The S&P 500 Price index returned 9.84% in 2016 – and that is the number you’ll see quoted most often in the press. However, a more extensive calculation including dividends reveals that the true 2016 S&P 500 return was roughly 12.25%.
Including Dividend Reinvestment is the Key to True Return Comparisons on the S&P 500
We know… if you’ve been following us for a while, we tend to beat the dividend reinvestment drum quite a bit. For the vast majority of investors (if not 100%) it’s the actual benchmark to check against.
Although dividend timing, fees, slippage, taxes and other factors will cause individual returns to vary from the 12.25% number quoted, it’s a closer approximation than price returns. Assuming price returns are accurate is also assuming that investors in some way discard their dividends. Unless investors are using burning dividend checks to heat their houses, this can’t be accurate.
We get these numbers from S&P Dow Jones Indices, the owner of the S&P 500. They estimate the effect of immediately reinvesting dividend payments of S&P 500 companies in the index.
Although DQYDJ doesn’t have calculators with daily resolution, we have built some tools to look at monthly total returns and the S&P 500:
- S&P 500 Dividend Reinvestment Calculator
What would a lump sum purchase in a month have returned in some time period?
- S&P 500 Periodic Reinvestment and Dividend Calculator
Possibly assuming some taxes and fees as well as additional investment, what’s a good estimate of a period’s returns?
- S&P 500 Historical Return Calculator
Aggregating all time periods in the data set, what returns and variance have we seen in the past over those periods?
- CAPE Calculator
A calculator which computes the Cyclically Adjusted Price to Earnings Ratio on the S&P for your choice of time period (default: ten years).
The 2016 S&P 500 Return
Simply including some accounting for dividends was the difference between a ‘single digit’ and a 10+% return on the S&P 500. Make sure you use the right one when you’re benchmarking your own portfolios (and be sure to account for your own dividends!).
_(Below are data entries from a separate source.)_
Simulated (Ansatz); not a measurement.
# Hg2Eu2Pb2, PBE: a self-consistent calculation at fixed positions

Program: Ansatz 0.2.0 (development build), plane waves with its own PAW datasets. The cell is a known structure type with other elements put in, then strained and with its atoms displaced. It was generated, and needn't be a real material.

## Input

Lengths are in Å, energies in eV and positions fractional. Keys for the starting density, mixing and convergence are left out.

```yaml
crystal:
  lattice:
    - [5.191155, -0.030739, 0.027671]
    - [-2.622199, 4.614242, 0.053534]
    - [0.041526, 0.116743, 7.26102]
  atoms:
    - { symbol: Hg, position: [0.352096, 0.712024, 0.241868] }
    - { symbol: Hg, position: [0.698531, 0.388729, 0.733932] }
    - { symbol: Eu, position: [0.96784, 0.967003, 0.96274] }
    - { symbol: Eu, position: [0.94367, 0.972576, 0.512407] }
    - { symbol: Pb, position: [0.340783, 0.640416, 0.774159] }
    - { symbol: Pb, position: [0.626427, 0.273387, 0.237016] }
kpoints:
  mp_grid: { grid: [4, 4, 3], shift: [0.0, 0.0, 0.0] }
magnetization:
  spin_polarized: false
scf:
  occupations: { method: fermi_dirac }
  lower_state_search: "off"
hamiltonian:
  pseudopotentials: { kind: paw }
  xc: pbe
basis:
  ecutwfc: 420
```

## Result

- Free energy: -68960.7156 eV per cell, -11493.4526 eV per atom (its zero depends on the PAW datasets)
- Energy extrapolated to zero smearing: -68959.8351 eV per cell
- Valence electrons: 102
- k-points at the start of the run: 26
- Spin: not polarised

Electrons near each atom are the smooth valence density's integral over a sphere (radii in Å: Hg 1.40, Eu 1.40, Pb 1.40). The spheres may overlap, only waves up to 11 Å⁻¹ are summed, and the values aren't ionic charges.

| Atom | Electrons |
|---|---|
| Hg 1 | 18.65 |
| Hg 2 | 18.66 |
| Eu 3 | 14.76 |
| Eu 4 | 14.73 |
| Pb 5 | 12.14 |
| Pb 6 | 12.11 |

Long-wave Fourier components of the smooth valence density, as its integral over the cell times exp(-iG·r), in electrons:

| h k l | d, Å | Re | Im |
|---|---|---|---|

Here are the exact numbers for the S&P 500 in 2016. We used the opening price on 1/4/2016 and the closing price on 12/30/2016 for these calculations. (Ed: As pointed out by Sagitta in the comments, another methodology would be to use the close price last year as the start point – in that case you’d be looking at ~ 11.96% gain).
|01/04/2016 Open||12/31/2016 Close||Annual Return|
|S&P 500 Total Return||3811.74||4278.67||12.25%|
|S&P 500 Index||2038.20||2238.83||9.84%|
Where do you see the S&P 500 going in 2017? Will it do as well as in 2016?